Using size-biased sampling for certain expectations

Let \{\pi_i\}_i be a well defined infinite discrete probability distribution (e.g., a draw from Dirichlet process (DP)). We are interested in evaluating the following form of expectations: E\left[ \sum_i f(\pi_i) \right] for some function f (we are especially interested when f = -\log, which gives us Shannon’s entropy). Following [1], we can re-write it as

E\left[ \sum_i \frac{f(\pi_i)}{\pi_i} \pi_i \right] = E\left[ E[ \frac{f(X)}{X} | \{\pi_i\}]\right]

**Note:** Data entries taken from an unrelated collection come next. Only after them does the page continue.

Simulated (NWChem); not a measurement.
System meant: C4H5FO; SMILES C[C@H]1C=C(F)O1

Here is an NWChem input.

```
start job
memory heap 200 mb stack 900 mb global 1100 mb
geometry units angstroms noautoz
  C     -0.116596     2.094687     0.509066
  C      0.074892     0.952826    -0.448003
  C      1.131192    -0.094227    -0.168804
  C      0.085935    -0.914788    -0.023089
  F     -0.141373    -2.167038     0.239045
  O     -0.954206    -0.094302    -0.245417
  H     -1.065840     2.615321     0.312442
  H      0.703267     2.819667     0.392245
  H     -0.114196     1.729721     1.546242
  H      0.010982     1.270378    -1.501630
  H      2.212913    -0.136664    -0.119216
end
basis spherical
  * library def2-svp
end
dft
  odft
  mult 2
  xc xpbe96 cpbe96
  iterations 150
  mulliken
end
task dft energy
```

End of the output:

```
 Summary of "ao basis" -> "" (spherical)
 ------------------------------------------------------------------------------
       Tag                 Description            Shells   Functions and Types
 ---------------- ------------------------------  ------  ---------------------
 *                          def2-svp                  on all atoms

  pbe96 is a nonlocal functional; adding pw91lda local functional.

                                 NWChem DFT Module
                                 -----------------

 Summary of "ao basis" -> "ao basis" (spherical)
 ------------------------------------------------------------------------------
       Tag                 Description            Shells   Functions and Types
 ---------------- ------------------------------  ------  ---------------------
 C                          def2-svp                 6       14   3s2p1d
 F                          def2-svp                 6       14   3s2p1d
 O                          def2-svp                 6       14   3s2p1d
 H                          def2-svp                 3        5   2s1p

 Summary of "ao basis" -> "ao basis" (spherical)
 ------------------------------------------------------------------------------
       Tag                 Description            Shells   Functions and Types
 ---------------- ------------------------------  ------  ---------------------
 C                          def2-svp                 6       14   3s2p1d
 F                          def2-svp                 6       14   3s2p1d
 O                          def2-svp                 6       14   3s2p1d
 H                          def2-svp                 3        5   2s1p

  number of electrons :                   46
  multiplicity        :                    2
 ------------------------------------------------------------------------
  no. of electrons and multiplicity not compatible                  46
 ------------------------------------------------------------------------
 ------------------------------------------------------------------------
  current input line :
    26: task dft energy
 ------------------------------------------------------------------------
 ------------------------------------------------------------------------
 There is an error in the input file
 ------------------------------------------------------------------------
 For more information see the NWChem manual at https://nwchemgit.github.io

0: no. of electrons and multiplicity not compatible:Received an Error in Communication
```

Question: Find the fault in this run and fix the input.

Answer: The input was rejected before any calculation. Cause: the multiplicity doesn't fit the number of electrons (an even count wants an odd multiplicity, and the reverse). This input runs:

where X is a random variable that takes the value \pi_i with probability \pi_i. This random variable X is better known as the first size-biased sample \tilde{\pi_1}. It is defined by \Pr[ \tilde \pi_1 = \pi_i | \{\pi_i\}_i] = \pi_i. In other words, it takes one of the probabilities \pi_i among \{\pi_i\}_i with probability \pi_i.

For Pitman-Yor process (PY) with discount parameter d and concentration parameter \alpha (Dirichlet process is a special case where d = 0), the size biased samples are naturally obtained by the stick breaking construction. Given a sequence of independent random variables V_n distributed as Beta(1-d, \alpha+n d), if we define \pi_i = \prod_{k=1}^{i-1} (1 - V_k) V_i, then the set of \{\pi_i\}_i is invariant to size biased permutation [2], and they form a sequence of size-biased samples. In our case, we only need the first size biased sample which is simply distributed as V_1.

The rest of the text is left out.